Corbyn and Israel: Concept and Reality


Yitzhak Laor is an Israeli poet, journalist and author of The Myths of Liberal Zionism. In this article, he comments on European refusal to acknowledge Israel as a colonial power and on allegations of anti-Semitism within the Labour Party.    

The concept of Israel has become a hidden cornerstone within political consensus in Western European states. This is not unrelated to the disappearing differences between the traditional Left and Right. Within the current political climate, not only Germany but also all other western states are ‘friends of Israel’. This amicable relationship with Israel means that an imaginary differentiation is assumed between the State of Israel and its constitution, its laws of citizenship, its inbuilt discrimination of non-Jews, as well as its occupied territories.

This ‘friendship’ means a “condemnation of the Israeli government’s settlement policy” spoken quietly like a murmured prayer. It means, of course, a “condemnation of terror”. The Western European consensus officially supports the Palestinian authority in its aspirations to statehood. However because of Israel’s continued domination of the occupied territories, Gaza and the West Bank are undergoing a dynamic process of deepening colonization. This triggers an inevitable resistance and further, merciless oppression.

The real Israeli state has turned into something very distant and different from the concept of Israel which Western Europe accepts as a political point of discussion; or as an institution with which it makes business and exchanges military and security measures. Hence the complete denial – through underreporting, ignorance and misrepresentation – of the extreme changes Israel has undergone over the last years. 

The almost 50 years of a lawless military dictatorship in the occupied territories means hundreds of thousands of prisoners kept in prisons that are always overflowing, and governed by court martials that have nothing to do with the law: all are “terrorists”, including children. These situations, which mock both human rights, the right to freedom and the right to a fair trial, do not appear in mainstream European media. Western Europe consistently ignores the Israelis’ continually expanding licence to kill Palestinians. In only the past seven months, Palestinians have been shot on the street, a majority of them high school children. Had these children been Jews, the police, despite them being armed with a knife or suspected of it, would simply have neutralized them.  Nor was this addressed when the Israeli General Yair Golan made comparisons between the current Israeli anti-democratic discourse and European discourse in the 1930s. He even mentioned Germany. Yes, General Yair Golan, the vice Chief of Israeli staff made this statement.

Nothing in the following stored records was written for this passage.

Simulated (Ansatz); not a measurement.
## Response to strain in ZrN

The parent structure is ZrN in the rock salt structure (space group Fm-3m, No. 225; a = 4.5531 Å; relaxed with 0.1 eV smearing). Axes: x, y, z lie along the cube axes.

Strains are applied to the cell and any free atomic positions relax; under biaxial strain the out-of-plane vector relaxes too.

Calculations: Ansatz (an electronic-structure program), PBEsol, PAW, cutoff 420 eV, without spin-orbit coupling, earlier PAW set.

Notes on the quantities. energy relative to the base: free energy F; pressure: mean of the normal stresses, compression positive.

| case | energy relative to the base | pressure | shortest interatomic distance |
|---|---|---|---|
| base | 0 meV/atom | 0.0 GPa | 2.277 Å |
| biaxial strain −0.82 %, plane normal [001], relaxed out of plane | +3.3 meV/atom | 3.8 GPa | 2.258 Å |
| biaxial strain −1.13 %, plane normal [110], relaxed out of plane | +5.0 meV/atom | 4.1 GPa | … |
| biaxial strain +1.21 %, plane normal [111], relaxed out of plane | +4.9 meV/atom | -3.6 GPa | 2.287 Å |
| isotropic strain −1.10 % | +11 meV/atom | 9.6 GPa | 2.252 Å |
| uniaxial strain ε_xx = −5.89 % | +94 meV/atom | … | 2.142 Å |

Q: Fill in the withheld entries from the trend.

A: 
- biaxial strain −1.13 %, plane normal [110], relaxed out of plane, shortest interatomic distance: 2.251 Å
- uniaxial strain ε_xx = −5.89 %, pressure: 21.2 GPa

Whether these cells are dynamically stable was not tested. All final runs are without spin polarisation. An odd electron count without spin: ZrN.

Although the rest of Europe ignores Israeli colonialism, Britain is an exception. I suppose that the reason for this is the Western European guilty conscience towards the Jews and Israel as Jewish history’s primary representative. This is an – albeit weak – explanation for how Britain and the rest of the EU member-states might differ in their approach to Israel. The British people and British Left politics never collaborated with the Nazis; they never denounced their Jewish neighbours. However, Nazi history is unrelated to current sympathy towards Israel or even to the West’s refusal to see the atrocities that take place in Israel and its colonies.

Britain however is also an exception, inasmuch as it the only Western European country where the conflict between left and right still has concrete political meaning, where this conflict is real and taking place in the centre of the political arena. In Western Europe, the demise of the Left has been replaced by a new political and ideological consensus. Here, Israel plays a major role, but only as a concept and as an image. In Europe one cannot be a democrat, a liberal, an honourable gentleman or gentlewoman without favouring Israel, despite what Israel and its agents might say to the contrary.

Britain is different. As the only genuine alternative on the Left and with parts of Labour being very critical of Israel, Labour under Jeremy Corbyn is vulnerable, even though some marginal statements made by its members have been embarrassing or even foolish. Britain has not yet been soaked in that culture of “Judeo-philia” which has increased in strength in Germany, France or Holland, countries where anti-Semitism flourished in the past.

But there is another political factor that is extremely important. Israel as a representation, as a set of images, was a tool of neo-colonialism during the “War of Terror” which seemed to unite the West. Israel still plays a major role because, “they know how to treat the bastards”, “they have no restraints and rightly so”, “they treat their natives as natives deserve to be treated”. The colonial past, which was never really buried in the West, finds its secret bank account, its Panama, or Jersey, in Israel, as an image and as an innovator.  The conflict between the West and Islam is a hit in Israel. Israelis love it. There are those in Europe, not to mention the USA, who live through that conflict, who invest heavily in it. This does not happen in the British Labour Party however, not under Jeremy Corbyn in any case. The results of the elections in London point towards a real difference between Britain and Western Europe. Labour, with its multi-ethnic grassroots, and the multi-religious communities in British cities, are under attack. As Western Europe has proven, there is no better way to shut the minorities up than to say “Your solidarity with Palestinians proves that you are a terrorist/anti-Semite”.

Jeremy Corbyn doesn’t need my help, but I need his, given the gloomy future my country faces.